Stay Curious!

Cambrian explosion: the state of virtual PBX providers

My employer has been looking for a company who can provide us with phone service designed for a decentralized, virtual-office consulting and support workforce, and after extensive surveying of the options, every single one comes up short on features, quality, or support. You can have one or sometimes two, but not all three, and we don’t really see signs of it getting better. There’s a real race to the bottom in this industry. We’ve had to get creative to make things work. (It is working, but I’ll get to that later.)

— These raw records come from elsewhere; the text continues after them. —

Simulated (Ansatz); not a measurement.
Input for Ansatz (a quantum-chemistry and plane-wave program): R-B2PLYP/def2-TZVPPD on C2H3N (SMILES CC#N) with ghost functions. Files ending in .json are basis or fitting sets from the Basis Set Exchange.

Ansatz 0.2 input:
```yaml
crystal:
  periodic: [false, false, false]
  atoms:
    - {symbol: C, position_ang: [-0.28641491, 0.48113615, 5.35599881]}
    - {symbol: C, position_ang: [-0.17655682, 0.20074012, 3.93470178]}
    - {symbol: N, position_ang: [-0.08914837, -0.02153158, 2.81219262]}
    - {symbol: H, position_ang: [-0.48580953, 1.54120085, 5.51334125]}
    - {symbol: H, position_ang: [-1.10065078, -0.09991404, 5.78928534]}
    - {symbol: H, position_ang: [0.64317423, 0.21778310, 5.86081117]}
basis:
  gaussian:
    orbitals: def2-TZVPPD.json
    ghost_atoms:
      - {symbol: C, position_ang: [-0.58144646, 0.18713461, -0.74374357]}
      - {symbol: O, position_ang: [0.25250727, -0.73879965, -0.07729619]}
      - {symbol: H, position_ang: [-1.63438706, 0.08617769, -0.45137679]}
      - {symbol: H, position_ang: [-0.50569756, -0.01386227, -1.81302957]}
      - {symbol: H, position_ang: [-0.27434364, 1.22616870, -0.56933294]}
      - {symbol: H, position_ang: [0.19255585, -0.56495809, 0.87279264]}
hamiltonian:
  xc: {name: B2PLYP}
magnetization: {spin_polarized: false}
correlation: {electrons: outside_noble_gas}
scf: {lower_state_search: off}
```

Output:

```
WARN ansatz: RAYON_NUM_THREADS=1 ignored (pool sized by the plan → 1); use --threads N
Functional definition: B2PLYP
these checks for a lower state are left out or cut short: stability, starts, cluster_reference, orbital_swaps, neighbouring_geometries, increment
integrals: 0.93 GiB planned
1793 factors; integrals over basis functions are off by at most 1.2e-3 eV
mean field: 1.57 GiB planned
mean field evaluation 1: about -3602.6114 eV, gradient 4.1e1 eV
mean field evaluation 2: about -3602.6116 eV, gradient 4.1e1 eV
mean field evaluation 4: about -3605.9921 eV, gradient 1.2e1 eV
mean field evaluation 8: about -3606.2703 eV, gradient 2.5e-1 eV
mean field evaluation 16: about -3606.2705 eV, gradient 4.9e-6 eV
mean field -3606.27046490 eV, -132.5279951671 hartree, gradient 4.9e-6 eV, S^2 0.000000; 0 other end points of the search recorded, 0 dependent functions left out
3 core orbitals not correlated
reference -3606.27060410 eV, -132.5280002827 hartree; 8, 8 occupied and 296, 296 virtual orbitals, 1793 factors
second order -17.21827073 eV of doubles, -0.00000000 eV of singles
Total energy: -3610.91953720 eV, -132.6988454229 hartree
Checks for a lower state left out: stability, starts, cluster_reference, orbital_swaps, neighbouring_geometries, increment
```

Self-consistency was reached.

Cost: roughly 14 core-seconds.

Right now I think there are too many immature providers in this space, none of them really doing what’s needed. It looks to me like there’s an enormous untapped market just waiting for some company to get it right. I predict that whoever does that will wipe the floor with their competition, and a lot of them will go out of business and leave a few giants behind.

I think we’re a little bit different from the target market these companies are after (though I think we’re part of a larger unrecognized market that’s under-served at present). We’re not your typical company, but I suggest that we are ahead of our time; in ten years, a lot of companies will look like us.

Call routing and scheduling

We want a customer or potential customer to be able to pick up the phone and call our toll-free emergency number day and night, and get connected to the on-call person wherever they are in the world. To make this happen, we’re currently using a vendor who supports flexible scheduling and something called call-blasting. One person is on-call. The phone system needs to call that person first. If the person picks up the phone, the phone system asks them to press 1 to accept the call. Pressing 1 completes the circuit and that’s the end of the story.

If the on-call person doesn’t pick up and acknowledge in a certain time period, the system simultaneously calls a selected group of others (call-blasting). Whoever picks up first and accepts the call gets connected to the caller.

The on-call person and the standby group need to be scheduled with great flexibility. Ideally, we’d like an API for the scheduling, so we can simply schedule on-call and backup groups in our internal systems, and communicate that to the service provider.

In the event that the system cannot get anyone to accept the call, it should drop the caller to voicemail, send the voicemail as an email attachment to our issue tracking system, and SMS alert another selected group of people. This shouldn’t have to be done, but we currently use this as a paranoid backup measure.

As our team grows, we will change what we’re doing. We might have multiple people on-call, and perhaps route based on originating location and/or daylight or working hours, so you get connected to someone close to you and don’t wake anyone up. Or we might choose a different strategy, such as automatically calling through to the smaller group who’s already assigned to you (for existing customers), based on caller ID and whether it’s working hours for that group. We may also have a person whose job it is to accept calls and route them the correct place (we do not want to do callbacks; doing a callback introduces more chances for something to go wrong). The point is – as we grow, we’ll need a better solution. The current solution is working for us because we’re engineers and we can make it happen through cleverness, but it won’t scale to hundreds of team members.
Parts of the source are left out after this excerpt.